Homer-Dependent Teams Rarely Win World Series

Humber

During the broadcast of the Orioles-Royals series Tuesday, I was struck by a stat mentioned regarding the Royals and their small-ball ways. Since 1985, only one team (2009 Yankees) has won the World Series after leading MLB in home runs during that regular season.

For Doug Melvin, that number (1) should be a keen warning. Or at least it should serve as an enthusiastic reminder, a plea if you will, because Doug seems not to be interested in home run-averse strategies. The bitter truth is the home run means nothing if you don’t win.

The Texas Rangers were second in MLB in homers in 2011 with 210, but they lost the Series to the Cardinals. The Brewers themselves led the league in homers in 2007 with a whopping 231. The record of that year’s club? 83-79, or one game better than 2014’s team. No playoffs.

The basic lesson here is that home runs are sexy and cool, but they don’t bring home the bacon. The Brewers have seemingly been built, even before Doug Melvin’s time, in a type of “shock and awe” fashion in which the Brewers blitz opponents with a power barrage teams are unused to seeing. Even now they are still thought of by some as “the AL team that plays in the NL,” mostly due to the character of their roster’s construction. The problem with blowing away an opponent with the force of mortar and artillery alone, however, is that eventually you get outflanked and ambushed.

Just look at how well waiting for the three-run homer is working out for the 2014 Orioles in the ALCS. The Orioles led MLB in homers this year, as well as in 2013 and many other years, but they are getting punked by the Royals’ simpler weaponry including sacrifice flies, stolen bases and moving the runners over. The Royals were dead last in homers in 2014 with 95, the only team under 100.
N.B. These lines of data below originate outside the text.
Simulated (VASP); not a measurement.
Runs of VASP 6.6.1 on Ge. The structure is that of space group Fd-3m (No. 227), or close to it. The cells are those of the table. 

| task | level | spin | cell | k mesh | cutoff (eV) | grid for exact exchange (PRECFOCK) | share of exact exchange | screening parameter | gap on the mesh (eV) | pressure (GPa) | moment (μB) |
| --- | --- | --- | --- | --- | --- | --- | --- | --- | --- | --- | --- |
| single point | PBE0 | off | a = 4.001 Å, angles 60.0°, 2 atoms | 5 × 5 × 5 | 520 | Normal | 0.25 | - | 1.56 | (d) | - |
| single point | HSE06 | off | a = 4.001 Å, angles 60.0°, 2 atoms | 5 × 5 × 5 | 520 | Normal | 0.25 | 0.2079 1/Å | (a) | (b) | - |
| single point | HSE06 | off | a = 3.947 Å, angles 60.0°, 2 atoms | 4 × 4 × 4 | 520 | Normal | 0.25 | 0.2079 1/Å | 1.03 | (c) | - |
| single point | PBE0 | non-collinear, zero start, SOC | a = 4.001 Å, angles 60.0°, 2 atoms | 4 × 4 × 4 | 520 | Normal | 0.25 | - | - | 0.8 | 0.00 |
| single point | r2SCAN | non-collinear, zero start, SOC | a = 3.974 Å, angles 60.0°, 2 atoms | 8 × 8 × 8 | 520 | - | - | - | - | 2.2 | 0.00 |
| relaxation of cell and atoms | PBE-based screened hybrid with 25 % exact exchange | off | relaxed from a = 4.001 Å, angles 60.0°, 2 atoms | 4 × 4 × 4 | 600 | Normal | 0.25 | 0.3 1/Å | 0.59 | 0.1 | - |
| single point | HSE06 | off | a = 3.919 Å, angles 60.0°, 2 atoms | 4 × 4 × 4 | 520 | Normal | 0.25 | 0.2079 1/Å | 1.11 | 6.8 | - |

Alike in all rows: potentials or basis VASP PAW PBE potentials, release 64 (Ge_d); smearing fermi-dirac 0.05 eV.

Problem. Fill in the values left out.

The Brewers need to diversify their weaponry. They need bows, slingshots and catapults, cap guns, air rifles and hand grenades. They need bloops, line drives, infield hits, doubles and triples to accompany the occasional home run. They need to beat the enemy with any and all means. If one thing isn’t working, well, move on to something else.

It’s not critical that the Brewers abandon the home run entirely. That would be unrealistic and somewhat silly at a stadium like Miller Park. But like the Royals of 2014, they should not expect the home run. They should not seek the home run. They should let the home run come to them by hitting the ball hard regardless of whether the ball drops on one side of the fence or the other. They should do or do not, as Yoda says. Not try.

The sooner Doug Melvin puts together a more balanced, complete team, the closer the Brewers will be to a slump-proof squad that can’t be defeated as regularly by lesser teams despite its impressive firepower. It will be tough, but Melvin should work hard to add at least one solid hitter who hits for average this offseason, if not two. Hey, maybe move a non-contact hitter like Carlos Gomez out of the leadoff spot. Because, really, there’s nothing sexy or cool about pop-outs or strikeouts, even if a hitter’s helmet flies off in the process.